Domestic demand drives Turkey’s economic growth
While headline growth came in lower than expected at 2.0% YoY in the first quarter, sequential growth remained robust at 1.0% QoQ. This indicates a respectable performance over the same period of last year driven by domestic demand, while the contribution of net exports remained negative
In the first quarter of 2025, Turkey's GDP growth was 2.0% year-on-year, falling short of the market consensus of 2.3% (and our call of 2.1%). Despite showing a moderation compared to previous quarters, this performance was mainly driven by both private consumption and investments.
1Q25 GDP translates into a quarter-on-quarter (QoQ) growth rate of 1.0% after seasonal adjustments, showing a momentum loss in comparison to the last quarter of 2024. However, it still marks a healthy reading given the technical recession last year with QoQ contractions in 2Q24 and 3Q24. The sequential performance is attributed to the turn of contributions from net exports and inventory build-up to positive, as well as increasing support from the government consumption despite a drag from both private consumption and investments.
GDP Growth (%, YoY)
When we look at the breakdown of expenditures:
- Private consumption recorded a 2.0% YoY growth, lifting the headline GDP by 1.6 percentage points (ppt) in an environment of rate cuts and acceleration in bank lending ahead of the March volatility.
- Investment appetite remained resilient with a 2.1% YoY growth, contributing 0.5ppt to GDP expansion. This growth is mainly due to a continued rise in construction investments (6.9% YoY) while machinery equipment investments turned negative, reducing 1Q25 investment growth.
- Public consumption positively contributed to the headline GDP with a 1.2% YoY increase, adding a 0.2ppt to 1Q growth. This reflects a relatively supportive fiscal stance with the budget deficit remaining well above the target set in the medium-term plan.
- Inventory build-up added 0.2ppt to the growth.
- Net exports pulled the headline growth down by 0.6ppt after a negative contribution in the 4Q24, due to accelerating imports.
In the sectoral breakdown, construction emerged as the biggest contributor, followed by services. Industry, on the other hand, was weak with a negative contribution as evidenced by early indicators such as capacity utilisation and PMI.
Drivers of growth (ppt contribution)
Overall, the Turkish economy made a relatively strong start to the year with continuing support from domestic demand. However, the outlook for the remainder of 2025 appears more cautious, as early indicators for the second quarter point to emerging signs of weakness following the volatility experienced in March.

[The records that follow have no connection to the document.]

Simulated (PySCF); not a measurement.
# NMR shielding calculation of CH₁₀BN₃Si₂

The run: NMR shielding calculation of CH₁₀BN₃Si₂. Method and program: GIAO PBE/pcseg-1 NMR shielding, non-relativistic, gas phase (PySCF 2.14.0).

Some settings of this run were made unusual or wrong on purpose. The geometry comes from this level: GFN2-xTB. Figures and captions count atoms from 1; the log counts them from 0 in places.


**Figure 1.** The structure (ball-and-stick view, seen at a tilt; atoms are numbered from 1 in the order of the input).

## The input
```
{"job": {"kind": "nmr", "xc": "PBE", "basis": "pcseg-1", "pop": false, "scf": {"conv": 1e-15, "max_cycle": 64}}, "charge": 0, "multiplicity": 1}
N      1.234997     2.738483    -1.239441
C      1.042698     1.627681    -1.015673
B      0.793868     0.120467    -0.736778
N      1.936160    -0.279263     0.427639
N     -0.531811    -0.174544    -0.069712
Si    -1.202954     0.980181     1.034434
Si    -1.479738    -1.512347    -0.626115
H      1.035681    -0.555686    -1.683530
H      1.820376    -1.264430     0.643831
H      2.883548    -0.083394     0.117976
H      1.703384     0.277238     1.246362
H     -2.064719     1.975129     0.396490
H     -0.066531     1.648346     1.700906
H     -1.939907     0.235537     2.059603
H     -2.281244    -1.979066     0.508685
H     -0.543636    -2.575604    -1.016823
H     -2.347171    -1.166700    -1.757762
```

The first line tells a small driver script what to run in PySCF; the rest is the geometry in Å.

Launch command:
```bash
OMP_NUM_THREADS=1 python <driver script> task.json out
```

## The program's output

While the market largely expects a resumption in interest rate cuts in the summer, the sharp decline in international reserves may result in a more gradual easing process. This slower adjustment is likely to put pressure on real economic activity.
Additionally, global economic challenges – especially those arising from US tariffs – could negatively affect Turkey’s export performance. The anticipated slowdown in economic growth across Europe and the US may create additional headwinds for exports.
Given these factors, we expect Turkey’s growth to decelerate from 3.2% in 2024 to 2.8% in 2025. However, the possibility of further economic weakness should not be overlooked.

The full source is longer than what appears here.